Nigeria woke up on Friday 4th June 2021 and we the citizens didn’t expect the bomb the Federal Government was about to drop on our lap. That afternoon at a press conference, The Minister For Information and Culture, Alhaji Lai Mohammed, announced the suspension in a statement issued in Abuja. He said the government of Nigeria has indefinitely suspended the operations of Twitter in the country. The statement accused the company of tolerating “activities that are capable of undermining the country’s corporate existence.”
For a minute, it felt like a joke, like a bad dream and almost like an empty threat. I think we all just hoped and waited in trepidation to see if the government was really going to take action. They didn’t waste time at all. By that evening, there were gradual reports of people being unable to access their Twitter accounts. Tweets were not loading. The telcos cut off access to the app and by midnight, everyone started to log in using alternate routes like VPN.
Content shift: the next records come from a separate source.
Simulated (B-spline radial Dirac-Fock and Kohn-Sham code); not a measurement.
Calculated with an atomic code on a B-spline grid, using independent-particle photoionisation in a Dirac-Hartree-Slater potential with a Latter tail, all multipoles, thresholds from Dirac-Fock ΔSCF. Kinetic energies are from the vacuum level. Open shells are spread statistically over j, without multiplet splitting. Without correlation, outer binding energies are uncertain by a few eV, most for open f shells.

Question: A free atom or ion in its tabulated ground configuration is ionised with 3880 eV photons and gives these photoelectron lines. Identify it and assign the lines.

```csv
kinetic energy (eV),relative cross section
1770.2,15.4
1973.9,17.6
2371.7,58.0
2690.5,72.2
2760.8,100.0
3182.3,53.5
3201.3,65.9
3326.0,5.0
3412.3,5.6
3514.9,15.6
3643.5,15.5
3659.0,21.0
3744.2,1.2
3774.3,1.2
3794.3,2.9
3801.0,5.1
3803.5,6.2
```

It should be noted that the obvious reason for this ban was because days earlier, Twitter deleted a controversial tweet by President Muhammadu Buhari. The tweet was deleted after the platform said it had violated its policy on abusive behaviour and many Nigerians on Twitter flagged the tweet and the company suspended the account of the Nigerian President.
In the original tweet, which was widely perceived as offensive, the president warned that anyone who attacked public infrastructure in the country’s southeast would be treated as “animals.” In the now-deleted tweet, Buhari wrote
“Many of those misbehaving today are too young to be aware of the destruction and loss of lives that occurred during the Nigerian Civil War. Those of us in the fields for 30 months, who went through the war, will treat them in the language they understand,”President Muhammadu Buhari
He was referring to the horrible two-year Nigeria-Biafra war, which killed an estimated one to three million people mostly from the Igbo tribe in the eastern part of the country between 1967-1970. This was while there was ongoing unrest in the eastern part of the country.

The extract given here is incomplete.